We're hugely excited about this for SnowPlow (https://github.com/snowplow/snowplow) - Redshift Postgres is a really attractive storage target for eventstream data. Bit of a shame they don't support hstore/JSON yet but hopefully that will come in time.
We're going to work on SnowPlow-Redshift integration next week, using the COPY command + SnowPlow S3 event files. It's great timing as we've been hitting the limits of what we can do in Infobright (which inherits MySQL's limit of 65532 bytes per row - an unfortunate restriction for a columnar database).
I think this is a smart move. I know companies who are doing their custom data warehousing using Infobright (another column store database), the free version. I am sure they will be interested to dump a lot of custom scripts and do all their querying on Amazon since their data is there anyway.
Initially I was really excited by Redshift, but when I got a chance to play with it I found out that there is no JDBC support for any kind of bulk insert or trickle loading.
The Postgres JDBC driver when you try and do batch inserts runs each statement individually and you end up inserting 10s of rows a second.
What if DynamoDB doesn't solve my problem because I need transactions?
Why do I have to write code to perform an extra step and pay the extra cost and latency of pushing data through S3 just to get it into Redshift?
Not supporting trickle loading is a leaky abstraction IMO. It's not a ton of code to log statements until you have enough to justify an import and you shouldn't push that complexity on every database user.
Postgres supports copying from a binary stream, why not support that?

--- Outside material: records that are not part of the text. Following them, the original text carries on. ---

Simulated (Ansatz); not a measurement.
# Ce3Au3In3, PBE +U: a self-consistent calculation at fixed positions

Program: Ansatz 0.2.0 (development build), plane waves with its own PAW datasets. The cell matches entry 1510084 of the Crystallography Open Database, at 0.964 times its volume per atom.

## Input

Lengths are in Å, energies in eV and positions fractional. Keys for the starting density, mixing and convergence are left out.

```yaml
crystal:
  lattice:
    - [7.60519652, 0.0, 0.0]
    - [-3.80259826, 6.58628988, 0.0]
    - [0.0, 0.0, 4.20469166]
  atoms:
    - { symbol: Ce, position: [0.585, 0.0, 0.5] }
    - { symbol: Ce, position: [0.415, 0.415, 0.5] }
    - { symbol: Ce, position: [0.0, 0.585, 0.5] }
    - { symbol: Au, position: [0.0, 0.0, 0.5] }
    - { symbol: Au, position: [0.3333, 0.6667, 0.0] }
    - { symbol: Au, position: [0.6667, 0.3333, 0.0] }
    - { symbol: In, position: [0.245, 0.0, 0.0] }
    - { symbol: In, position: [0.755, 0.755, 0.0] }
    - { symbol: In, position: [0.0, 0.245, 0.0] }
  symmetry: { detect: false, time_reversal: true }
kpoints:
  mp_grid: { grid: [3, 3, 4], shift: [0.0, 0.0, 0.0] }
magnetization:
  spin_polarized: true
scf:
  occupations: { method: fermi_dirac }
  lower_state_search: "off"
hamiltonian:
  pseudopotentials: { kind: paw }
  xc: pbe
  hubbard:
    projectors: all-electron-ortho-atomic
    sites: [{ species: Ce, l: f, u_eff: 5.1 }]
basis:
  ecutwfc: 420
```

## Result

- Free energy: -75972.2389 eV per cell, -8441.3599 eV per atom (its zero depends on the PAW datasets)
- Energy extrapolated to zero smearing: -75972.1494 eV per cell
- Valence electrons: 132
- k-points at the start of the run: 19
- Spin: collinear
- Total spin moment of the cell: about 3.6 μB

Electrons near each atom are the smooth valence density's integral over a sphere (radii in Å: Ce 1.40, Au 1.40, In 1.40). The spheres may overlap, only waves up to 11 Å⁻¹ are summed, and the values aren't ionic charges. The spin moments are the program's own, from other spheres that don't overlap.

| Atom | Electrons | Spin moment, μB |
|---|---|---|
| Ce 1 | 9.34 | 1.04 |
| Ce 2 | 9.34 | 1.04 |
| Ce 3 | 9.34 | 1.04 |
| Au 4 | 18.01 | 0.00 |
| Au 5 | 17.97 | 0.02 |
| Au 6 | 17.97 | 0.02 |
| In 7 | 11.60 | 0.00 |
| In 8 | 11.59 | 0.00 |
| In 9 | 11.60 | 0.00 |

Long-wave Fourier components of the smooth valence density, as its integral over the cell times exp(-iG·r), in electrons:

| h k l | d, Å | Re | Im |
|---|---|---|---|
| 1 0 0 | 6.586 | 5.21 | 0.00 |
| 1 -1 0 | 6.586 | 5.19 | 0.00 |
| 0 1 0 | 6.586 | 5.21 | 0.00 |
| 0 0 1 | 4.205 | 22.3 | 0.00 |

I'd have to agree with arielweisberg here. Our organization was really excited about Redshift a few days ago, but after seeing each of our individual INSERTs take upwards of 2 seconds, and hearing that we should first upload to S3 or Dynamo, we decided the platform would not fit our needs.
Our goal is minimal architecture complexity, and to upload log files or other data to a file system before loading it into a data warehouse just doesn't make sense.
We're currently looking into Hadoop/HDFS/Impala due to cost constraints (Vertica would have been our primary choice). If anyone has any other suggestions it would be great to hear them.
It runs each statement individually? Or commits each statement individually?
Column stores are destined to have slower inserts, due to how the data is stored on disk. But if they are actually committing each statement individually, that is a problem.
We use snowplow JS with a custom django app that we include in each project. It stores clicks and events in Redis, as well as gziped logfiles for permanent storage. The redis data expires after a configurable period of time.
This seamlessly integrates with existing Data Warehouse software solutions and Redshift handles everything you'd normally had to configure, import, read, query yourself using RDS; plus it uses S3 to store its backups and let the client restore their datasets from it. So it doesn't compete with it, my understanding is that it might as well utilize both but in a ready made package that integrates with existing data warehousing solutions.
Amazon RDS is for OLTP workloads. Redshift is a distributed, column-oriented store that's designed for OLAP workloads. For more info: http://aws.amazon.com/redshift/faqs/#0110
We're going to work on SnowPlow-Redshift integration next week, using the COPY command + SnowPlow S3 event files. It's great timing as we've been hitting the limits of what we can do in Infobright (which inherits MySQL's limit of 65532 bytes per row - an unfortunate restriction for a columnar database).